Hermann Keyserling – Part 2

This is the second and final installment of Julius Evola‘s commentary on Hermann Keyserling from Saggi sull’Idealismo Magico. Evola refers to Keyserling’s “brilliant interpretation of the function of meaning, according to which understanding is removed from the rational and peripheral plane and compenetrated with the principle of deep self-realization and power.” ⇐  Part 1

Some of the main points to note:

  • There are deeper levels of consciousness from which the Self has more power over the physical world.
  • The physical world is not self-sufficient, but is related to a spiritual power for its ultimate explanation
  • The accumulation of facts and knowledge is not the important thing. Rather, it is the deepening of one’s level of consciousness
  • Meaning is really the self-possession of the person
  • The physical world is not destiny, it does not consist of brute facts
  • Reality is in fact malleable, perfectly reflecting what the Self conceives as its meaning
  • The individual must accept full responsibility for his world
  • In that way, he overcomes fate and becomes free

Clearly, the problem of knowledge in the doctrine of “meaning” is strictly connected to the problem of power, which Keyserling resolves by means of the theory of the levels of consciousness. As we previously noted as characteristic of idealism, the premise is that every objective thing depends on a subjective thing, that things are what we are or, better, what we posit to ourselves. To will to dominate the external world, i.e., acting in the level of the mass and physical determinisms, is an impossible and contradictory assumption: but things are quite different when the I brings its own action into the deep level of transcendent causes, into the sphere of “meaning” that is that incorporeity that conditions the corporeal and that is conditioned by nothing. Human liberty in its highest aspect consists in the idea that where the focus of our consciousness falls depends on us. We can posit this focus in the world of the phenomenon where there is no place for a real initiative, or else at the point of the original creative function, whose principle is freedom and possibility. In other words: every phenomenon never constitutes a last instance, but presupposes a spiritual power to which its explanation and consistency refers back: when we posit ourselves with this power in relation to the other, when we do not understand it, it appears to us as unbending fate; when instead it is reaffirmed to us in that divine spark that remains in the individual and that is the deep source of his life, that world that first held us in iron slavery becomes our instrument for a silent transformation.
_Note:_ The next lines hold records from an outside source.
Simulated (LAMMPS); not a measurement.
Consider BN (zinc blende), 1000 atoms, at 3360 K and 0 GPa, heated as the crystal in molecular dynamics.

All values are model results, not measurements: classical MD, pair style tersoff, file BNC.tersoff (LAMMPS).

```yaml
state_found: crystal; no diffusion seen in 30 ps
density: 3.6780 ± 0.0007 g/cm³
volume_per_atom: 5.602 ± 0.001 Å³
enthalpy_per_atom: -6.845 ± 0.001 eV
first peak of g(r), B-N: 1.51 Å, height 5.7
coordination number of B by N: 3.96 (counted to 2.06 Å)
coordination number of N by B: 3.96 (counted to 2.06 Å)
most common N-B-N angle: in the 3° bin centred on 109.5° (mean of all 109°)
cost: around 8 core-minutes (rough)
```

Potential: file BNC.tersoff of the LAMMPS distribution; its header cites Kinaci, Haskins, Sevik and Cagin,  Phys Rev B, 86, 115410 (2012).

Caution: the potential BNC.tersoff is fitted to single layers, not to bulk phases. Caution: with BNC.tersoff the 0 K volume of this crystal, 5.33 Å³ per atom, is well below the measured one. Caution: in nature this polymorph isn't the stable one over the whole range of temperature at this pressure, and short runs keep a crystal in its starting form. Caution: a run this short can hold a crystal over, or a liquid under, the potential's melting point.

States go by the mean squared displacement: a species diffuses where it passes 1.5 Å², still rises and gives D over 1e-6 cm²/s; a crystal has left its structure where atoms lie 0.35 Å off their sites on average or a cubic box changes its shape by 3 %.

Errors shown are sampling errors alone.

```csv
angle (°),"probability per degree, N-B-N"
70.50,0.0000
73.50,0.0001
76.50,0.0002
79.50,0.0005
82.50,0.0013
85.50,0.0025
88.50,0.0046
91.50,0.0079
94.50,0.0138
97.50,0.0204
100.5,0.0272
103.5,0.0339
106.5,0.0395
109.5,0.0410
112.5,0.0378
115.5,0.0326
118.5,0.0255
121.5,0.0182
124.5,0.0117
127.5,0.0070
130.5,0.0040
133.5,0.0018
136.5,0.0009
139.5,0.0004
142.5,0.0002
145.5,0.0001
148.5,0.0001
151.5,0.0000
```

Then it will be able to determine unconditionally the form in which reality will have to appear to us, to actually live the given not as a last instance, but as one that is malleable and reflects passively what the I conceives in the region of meaning. “The representation creates reality, and not vice versa”; “the faculty of representation is unconditioned”; the I can, by means of a movement of the level of consciousness, possessing itself in this faculty”—such are the principles of Keyserling’s doctrine of power similar to those characteristic of esoterism and certain western schools of magic.

The fundamental point is added to that, even if not so distinctly affirmed like Michelstaedter: namely, the individual must rise to the awareness of absolute responsibility, he must make himself adequate to his own life and not only in the order of the subjective properly called, but also in the order of the cosmic and the universal. The I must make himself the last cause and must be able to take the weight of world responsibility on himself, without trying to push it back onto another; since only on condition of assuming it, can the person hope to go beyond destiny to freedom.

The principle merit of the “School of Wisdom” is that it affirmed that what is important is not to procure new knowledge or experiences, but rather to change the level of one’s own personality, to bring the center of the I onto another plane or dimension in which the relationship to one’s activity is that of possession and unconditioned determination. In that he agrees fully with magical idealism, and still more so when he suggests such a plane as that of the Lord. The concept of “meaning” instead demands a greater individuation. In fact the question must be asked: what is the meaning of this “meaning”? Since it certainly has something to do with its general mystical and self-creative aspect: but when the dialectic of expression mentioned above is grafted onto it, things become complicated. “Meaning” understood as a fate of self-expression, objectifying itself, reasserting itself in new expressions, etc., is what can be less comprehensible and in no way surrenders to the brute given of dialectic laws to which rationalism is subjected to.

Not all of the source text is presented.